Esteghlal Iran Culture and Sport Private Joint Stock Company v. award of 7 October 2019
102. Similarly, the Sole Arbitrator in CAS 2010/A/2401 refused to postpone and change the venue of a major boxing competition based on the significant costs a bona fide third party had already incurred for the organization of the event, the costs for the commercialization of the event and the risk for the reputation and eventual success of the championship.
103. The Sole Arbitrator finds that the overall behaviour of the Appellant falls short of the well- set sports industry practices and jeopardizes the success and reputation of the Iranian Super Cup. Consequently, upon a comprehensive analysis of the Appellant’s behaviour, the Sole Arbitrator is satisfied that said behaviour amounts to a de facto withdrawal from the competition.
104. The relevant FFI Regulations are to be found in Article 61:
“Article 61. Failure to hold match and leave match
If a match fails to be organized or remains uncompleted due to a behaviour (either due to an action or omission of a team or a behaviour which club (team) considered as responsible (with the exception of force majeure), the respective responsible club (team) will be announced loser (3-0) by the disciplinary committee, in addition to be sentenced to the payment of minimum five hundred million Rials cash fine”.
105. Therefore, the Appellant’s de facto withdrawal from participation in the match undoubtedly qualifies as an act resulting in the failure of the match to be organized as the mere mitigation obligation of the First Respondent mandated it to cancel the match in order to limit losses. As such, the Appellant’s behaviour is in clear violation of Article 61 of the FFI Regulations.
106. The only exception to holding the club responsible for its withdrawal would be if such behaviour was prompted by force majeure circumstances. The risks enumerated by the Appellant certainly fail to qualify as exceptional circumstances.
107. For the sake of clarity, the Sole Arbitrator is confident that the last sentence of the Appellant’s letter dated 19 August 2018 could offer some kind of guidance as to establishing its motivation which, as pointed out above, and in the absence of further argumentation, does not reach the level of force majeure:
“Furthermore, please note that due to the sensitive situation of this match in the society, organizing the Super Cup match in due time and determination of the winner by scores of the teams was the best way rather than awarding the cup to the non-winner team in advance”.

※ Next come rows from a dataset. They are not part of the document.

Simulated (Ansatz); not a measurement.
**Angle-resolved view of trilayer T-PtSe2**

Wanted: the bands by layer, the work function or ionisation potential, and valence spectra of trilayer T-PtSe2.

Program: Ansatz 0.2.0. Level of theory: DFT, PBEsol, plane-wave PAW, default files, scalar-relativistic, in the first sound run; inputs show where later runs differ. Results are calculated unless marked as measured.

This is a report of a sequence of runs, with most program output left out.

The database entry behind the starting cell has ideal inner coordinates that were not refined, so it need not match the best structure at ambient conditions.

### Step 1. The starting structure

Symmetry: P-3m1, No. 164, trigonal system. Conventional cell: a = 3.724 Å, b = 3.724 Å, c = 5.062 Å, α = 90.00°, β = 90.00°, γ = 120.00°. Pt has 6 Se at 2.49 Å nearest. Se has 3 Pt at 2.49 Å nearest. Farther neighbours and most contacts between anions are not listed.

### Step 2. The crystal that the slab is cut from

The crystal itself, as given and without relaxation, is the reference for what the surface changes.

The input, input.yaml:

108. The Sole Arbitrator therefore concludes that the Appellant violated Article 61 of the FFI Regulations.
Esteghlal Iran Culture and Sport Private Joint Stock Company v. award of 7 October 2019
D. Depending on the answer to (C) above, what is the appropriate sanction for the
Appellant’s withdrawal?
109. As established in the previous section, by withdrawing from the match, the Appellant had prompted the Second Respondent to cancel the match. Such act of the Appellant constitutes a violation of the FFI Regulations and shall be sanctioned as per the second part of Article 61 providing the following:
“Article 61. Failure to hold match and leave match
If a match fails to be organized or remains uncompleted due to a behaviour (either due to an action or omission of a team or a behaviour which club (team) considered as responsible (with the exception of force majeure), the respective responsible club (team) will be announced loser (3-0) by the disciplinary committee, in addition to be sentenced to the payment of minimum five hundred million Rials cash fine”.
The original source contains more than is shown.